Despite the chill, Centipede Eest rocks the dirty boulevard | Music | Pittsburgh | Pittsburgh City Paper

Despite the chill, Centipede Eest rocks the dirty boulevard

Drivers heading Downtown on Bigelow Boulevard last Friday night caught a glimpse of something gloriously surreal -- and I'm not talking about French-Fry Park. Facing the Bigelow traffic in the parking lot of the Machine Age recording studio, last week's CP cover-boys Centipede Eest played the first of two album-release shows for an appreciative crowd that included everyone from local musicians and music-scene regulars to tots.

Opening the show, in the greenish glare of flickering fluorescent lights, was Raw Blow, headed up by Dirty Faces frontman Terry Carroll, a.k.a. T-Glitter. For each song, the band laid down an obscure soulful, surfy sample, adding live upright bass, drums and electronic squeals, as T-Glitter stalked the perimeter with the mic. The effect was not unlike a (ahem) raw, Pittsburghian take on the Danger Mouse sound. In between sets, Edgar Um kept up the rattle-trap grooves and weirdness on the turntables, as bundled-up attendees browsed a spread of kabobs and chips, and quaffed PBRs.

Centipede's tight set featured cuts from the band's new record Confluence, and its trademark slashing guitar interplay, off-kilter lyrics and insistent grooves. If the band didn't seem to go all-out for the outdoor show, the members had ample reason to keep some energy in reserve. Moments after finishing their set, they loaded up for the second show of the night, around the corner at Gooski's.

While some doubtless followed the band into Polish Hill, I veered off to the Shadow Lounge to check out Rhyme Calisthenics. The game-show/emcee-battle drew a fun, wall-to-wall crowd that alternately cheered, laughed and, in some instances, booed loudly as local emcees freestyled on topics determined by spinning the "Wheel of Skillz" (including, memorably, duct tape and athlete's foot spray).

It seems I made a wise choice, according to our correspondent on this busy Friday night in the 'Burgh: "Dude, you picked the right Centipede show to go to," writes frequent CP contributor Margaret Welsh. "I've never seen Gooski's so packed, I thought I was going to have a nervous breakdown. It was weird."
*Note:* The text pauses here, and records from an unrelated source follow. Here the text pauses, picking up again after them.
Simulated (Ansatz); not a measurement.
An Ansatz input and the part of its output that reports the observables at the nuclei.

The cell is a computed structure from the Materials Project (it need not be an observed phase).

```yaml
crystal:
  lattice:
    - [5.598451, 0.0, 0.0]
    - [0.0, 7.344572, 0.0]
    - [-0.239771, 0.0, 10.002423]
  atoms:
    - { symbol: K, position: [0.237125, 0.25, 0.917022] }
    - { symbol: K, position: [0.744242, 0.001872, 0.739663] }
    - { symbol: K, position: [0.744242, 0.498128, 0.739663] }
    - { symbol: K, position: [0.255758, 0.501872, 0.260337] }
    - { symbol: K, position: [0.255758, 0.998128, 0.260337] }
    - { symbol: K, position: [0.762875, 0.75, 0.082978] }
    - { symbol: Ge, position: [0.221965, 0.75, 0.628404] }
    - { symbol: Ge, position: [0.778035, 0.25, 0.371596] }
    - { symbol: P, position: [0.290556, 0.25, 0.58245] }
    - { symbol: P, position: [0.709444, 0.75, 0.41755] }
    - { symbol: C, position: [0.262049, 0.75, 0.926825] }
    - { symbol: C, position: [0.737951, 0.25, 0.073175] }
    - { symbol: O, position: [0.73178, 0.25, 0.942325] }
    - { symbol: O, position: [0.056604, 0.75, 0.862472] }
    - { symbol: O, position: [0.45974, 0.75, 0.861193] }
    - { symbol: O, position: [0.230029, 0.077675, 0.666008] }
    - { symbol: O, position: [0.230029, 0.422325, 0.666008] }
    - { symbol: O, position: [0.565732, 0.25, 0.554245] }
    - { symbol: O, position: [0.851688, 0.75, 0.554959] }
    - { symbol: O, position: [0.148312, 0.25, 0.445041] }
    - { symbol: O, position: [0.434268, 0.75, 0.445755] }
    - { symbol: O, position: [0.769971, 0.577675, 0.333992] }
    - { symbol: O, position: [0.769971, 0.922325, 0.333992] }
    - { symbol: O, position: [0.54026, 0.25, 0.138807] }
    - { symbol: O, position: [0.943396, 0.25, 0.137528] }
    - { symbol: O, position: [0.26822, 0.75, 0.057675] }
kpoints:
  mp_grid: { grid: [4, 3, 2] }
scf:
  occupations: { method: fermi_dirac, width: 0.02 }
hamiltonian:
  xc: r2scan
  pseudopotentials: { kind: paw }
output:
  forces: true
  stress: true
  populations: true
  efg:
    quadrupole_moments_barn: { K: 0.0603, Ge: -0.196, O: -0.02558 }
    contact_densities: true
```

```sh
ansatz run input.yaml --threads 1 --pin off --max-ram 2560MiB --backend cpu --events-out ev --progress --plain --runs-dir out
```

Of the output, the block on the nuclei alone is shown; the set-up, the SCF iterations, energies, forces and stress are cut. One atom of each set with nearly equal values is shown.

While Centipede's free outdoor set didn't top the apocalyptic bacchanal of Midnite Snake's legendary 2007 show at Iron Eden -- at least in terms of sheer numbers and insanity -- it definitely delivered as a last outdoor show of this season, up there with the performance by Japanther and others earlier this summer in the Carnegie Museum of Art's courtyard. As we head into winter hibernation -- and try to figure out whether to quit smoking already or brave the cold outside our newly smoke-free venues -- here's hoping next spring brings more of these one-of-a-kind, celebratory shows in non-traditional venues.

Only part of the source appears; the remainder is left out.